But they also set children up for frustrations in school, from difficulties with attention, learning, and behavior, to poor motor patterns needed to master reading, writing, math, logic, problem-solving, and creative thinking.  Sedentary behaviors make it harder for children to sit at a desk, hold a pencil, or hold a book simply for lack of basic strengths that should have been developed in a childhood filled with physical play.

Children learn with their bodies.

Children’s brains depend on their bodies to perform in and out of school.

But if their brains don’t know how to use their bodies for school and play, then their brains get frustrated, and their brains will make their bodies move even when it is not appropriate.

Their brains will make their bodies move, distracting them and making it almost impossible to attend.

It is time to stop this madness.  It is time to turn back to developmentally appropriate schooling for our children.

And that starts with building a foundation on which all other learning builds.

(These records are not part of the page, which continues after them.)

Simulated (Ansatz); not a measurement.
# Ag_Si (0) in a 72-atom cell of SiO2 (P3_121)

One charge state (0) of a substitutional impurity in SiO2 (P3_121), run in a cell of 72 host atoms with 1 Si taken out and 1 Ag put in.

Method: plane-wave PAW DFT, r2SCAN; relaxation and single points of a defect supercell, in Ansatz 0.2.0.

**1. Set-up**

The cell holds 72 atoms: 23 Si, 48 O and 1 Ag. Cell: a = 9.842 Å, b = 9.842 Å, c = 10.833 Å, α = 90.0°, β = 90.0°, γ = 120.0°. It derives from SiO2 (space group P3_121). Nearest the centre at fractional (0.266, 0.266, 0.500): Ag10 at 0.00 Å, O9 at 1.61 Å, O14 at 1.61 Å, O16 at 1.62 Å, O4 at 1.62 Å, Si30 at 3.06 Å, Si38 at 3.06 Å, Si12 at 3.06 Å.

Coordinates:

As we start this new school year, we at Pivot to Play® encourage you to

  1. Get your students moving in the school day as much as possible.  This includes permitting yourself to stop everything when you see your students going sideways and getting them active for as little as 1-2 minutes. Even better, take note of what happens each time you get them moving.  We bet 9 out of 10 times if not 10 out of 10, your students will be more focused and attentive after moving. (Need help?  We gotcha!)
  2. Argue for more moving during the school day, both free and structured play, on the playground and in the classroom. (Need help?  We gotcha!)
  3. Talk to parents, other teachers, administrators, and any decision-makers about the power of physical play to a child’s academic journey. (Need help?  We gotcha!)

We humans, big to pint-sized, are designed to move our bodies.  Our minds, our health, and our bodies aren’t separate parts acting in parallel but as a whole synchronous package.  When we treat each part separately we fail to honor their interdependence.  When we add moving back into the school day, we are improving the learning process not hindering it.